Employee use of smartphones, tablets for company business has retailers pondering ROI.
With smartphones becoming commonplace, many retailers are plowing resources into various mobile marketing, loyalty and payment applications as a way to reach their customers.
But what about internal organizational uses for mobile technology? Seems obvious. And yet, by all accounts, the capabilities of electronics at the consumer level have far outpaced what employees can take advantage of on the job. “The challenge to why mobile isn’t used more inside each organization is deciding who pays for the device or service—the business or the employee?” says Chip Stadjuhar, president and CEO of Skyline Products, Colorado Springs, Colo.

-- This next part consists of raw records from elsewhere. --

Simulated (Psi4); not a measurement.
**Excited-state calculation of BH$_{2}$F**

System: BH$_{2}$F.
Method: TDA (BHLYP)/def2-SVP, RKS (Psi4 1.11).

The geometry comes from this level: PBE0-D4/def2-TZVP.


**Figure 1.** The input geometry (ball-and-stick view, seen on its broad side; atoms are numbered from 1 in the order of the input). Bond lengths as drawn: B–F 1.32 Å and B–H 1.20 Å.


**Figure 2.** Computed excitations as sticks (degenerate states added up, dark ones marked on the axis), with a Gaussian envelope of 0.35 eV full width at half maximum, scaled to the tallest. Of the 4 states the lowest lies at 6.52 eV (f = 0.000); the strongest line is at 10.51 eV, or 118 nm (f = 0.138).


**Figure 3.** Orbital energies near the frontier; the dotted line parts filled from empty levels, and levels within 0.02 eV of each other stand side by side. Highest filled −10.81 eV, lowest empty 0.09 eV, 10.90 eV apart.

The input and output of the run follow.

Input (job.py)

Alluding to a chain that took back cellphones it gave employees because of prohibitive costs, he says, “Instead of it being a cost issue, [retailers] should be evaluating it on what operations could be run [using mobile technology] and then who in the organization should have it.”
Murphy Oil USA, El Dorado, Ark., found a return on investment from all of its field managers using tablets. “If you want your district manager to use information to target specific tasks, you need to put it in their hands,” says Melissa Lindsey, manager of internal communications and business programs for the 1,100-store chain. “If you have 10 to 15 stores, you have the information right there.”
Among the benefits tied to mobility include:
- Real-time information.
- Flexibility on the road, especially for traveling managers.
- Nimbleness in the store, so visiting district managers don’t interrupt store operations.
- More customer face time for store managers, in that they can access information while on the sales floor.
- Ability to act. With some solutions, managers can electronically deal with issues such as changing street postings.
Soon the industry won’t be able to ignore the benefits of internal mobile solutions, according to Stadjuhar. “The world has changed,” he says. “For the c-store industry, there’s the corporate office and site level, with much of the workforce out in the field.”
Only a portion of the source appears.